With new technology comes new fundamental interface paradigms. These sorts of paradigms don't change often and are intrinsically tied to hardware capabilities. As technology evolves, we tend to settle on a core interface that defines how developers build the products we come to love. In the early days of computing, we used printers and punchcards. Then, the mother of all demos showed us the future: the display, mouse and keyboard. These are such powerful concepts that almost 50 years later we are still using them. More recently, touchscreens, and in particular the capacitive touchscreen, have driven the smartphone revolution. Wayne Westerman and John Elias brought these to the world and paved the way for companies like Apple and Google to build the modern smartphone.
We are currently in a rare moment where we can see an approaching shift in technology. Outside of videogames, where Nintendo does something wacky every 5 years or so, it is hard to think of another time in recent memory when we saw this shift coming and had a time to ruminate on it before it emerged.
Mixed Reality is one of these shifts. In this post, I want to wildly speculate on what the core interface paradigm for this technology will be. How will we select information we care about? How will we input text? How do we navigate between different sections of the UI? Of course, I am going to focus on Magic Leap but I want to start somewhere else. Hololens.
Wait a minute. This isn't an approaching shift in technology. It is already here. You can buy a hololens dev kit for $3000 and start playing with it today. We have a fully working and thought out interface for an MR product right now.
Hololens isn't yet a consumer product. It is a work in progress. Hands on articles, videos and, seemingly, even Microsoft have all agreed that the technology is amazing but the product isn't quite ready for consumer release. That said the interface seems to be fairly well thought out and I think Magic Leap will operate in a similar way.
HoloLens uses the position and orientation of a user's head, not their eyes, to determine their gaze vector
Hololens has 3 forms of interaction: gaze, gesture and voice. To broadly put these in a context of how we use technology today we can think of gaze as similar to a mouse, gestures as similar to mouse buttons and voice behaves like the keyboard.

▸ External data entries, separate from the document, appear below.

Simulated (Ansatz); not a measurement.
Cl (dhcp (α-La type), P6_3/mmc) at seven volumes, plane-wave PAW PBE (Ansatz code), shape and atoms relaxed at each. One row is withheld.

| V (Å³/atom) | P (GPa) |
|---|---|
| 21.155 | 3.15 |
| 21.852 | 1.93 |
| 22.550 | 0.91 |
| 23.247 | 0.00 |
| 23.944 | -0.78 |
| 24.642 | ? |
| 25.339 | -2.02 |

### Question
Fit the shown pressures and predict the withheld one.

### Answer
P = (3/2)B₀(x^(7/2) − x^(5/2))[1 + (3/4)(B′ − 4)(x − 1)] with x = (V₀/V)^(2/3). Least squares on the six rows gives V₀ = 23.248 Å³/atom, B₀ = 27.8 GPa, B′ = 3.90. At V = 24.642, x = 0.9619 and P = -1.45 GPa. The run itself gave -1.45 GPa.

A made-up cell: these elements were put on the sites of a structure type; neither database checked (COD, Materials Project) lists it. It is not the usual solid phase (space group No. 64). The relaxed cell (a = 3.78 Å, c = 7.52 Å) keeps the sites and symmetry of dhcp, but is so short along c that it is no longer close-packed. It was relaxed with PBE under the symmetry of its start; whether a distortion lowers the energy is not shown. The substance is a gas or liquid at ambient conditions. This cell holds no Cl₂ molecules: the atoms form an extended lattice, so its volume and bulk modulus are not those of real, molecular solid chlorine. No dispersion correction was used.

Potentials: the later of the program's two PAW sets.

I worry about these interaction paradigms. We all know how annoying voice interaction is to use. We've all tried Siri and Google Now and then decided not to use them except if very rare situations. If the Wii/Kinect/Playstation Move proved anything it is that gesture based input tends to be terrible. The reason we get annoyed using voice input and gestures is an issue of feedback. Voice input is slow. You don't know if the system is correctly picking up the words you are saying until you are done saying them. Even if it works 90% of the time, the 10% that it doesn't is so frustrating that you give up on it entirely. Gestures have the same problem. It can be hard to tell if the system has actually registered your gesture or if it is just slow to load in this instance. A mouse and keyboard would suffer the same issues if they were as unreliable but they tend to be the most responsive part of a computer. You know your computer is really struggling when you can type faster than the characters are being displayed. Gaze, on the other hand, is less proven and perhaps has the most potential.
So what else can we do? Honestly, I have no idea. Gaze, Gesture and Voice are the most obvious way to approach this problem and I expect Magic Leap to utilize them. Perhaps the only thing they can do is try to make these inputs as reliable as a mouse or keyboard. We see hints of this already. Magic Leap needs to do frame by frame, highly accurate eye tracking to achieve a light field display. This can be used for the gaze portion of the UI. I imagine you will simply have to look at something to select it in some way. We can already do this today. There is a company today called Tobii that has built eye tracking for your laptop.
This shows what is available to consumers today but in quite a different form factor. Given Magic Leap will be far closer to the eye I would speculate they might be able to do a better job than Tobii. If it is highly accurate it may have the same reliability as the mouse and alleviate any concerns for the gaze section of the interface.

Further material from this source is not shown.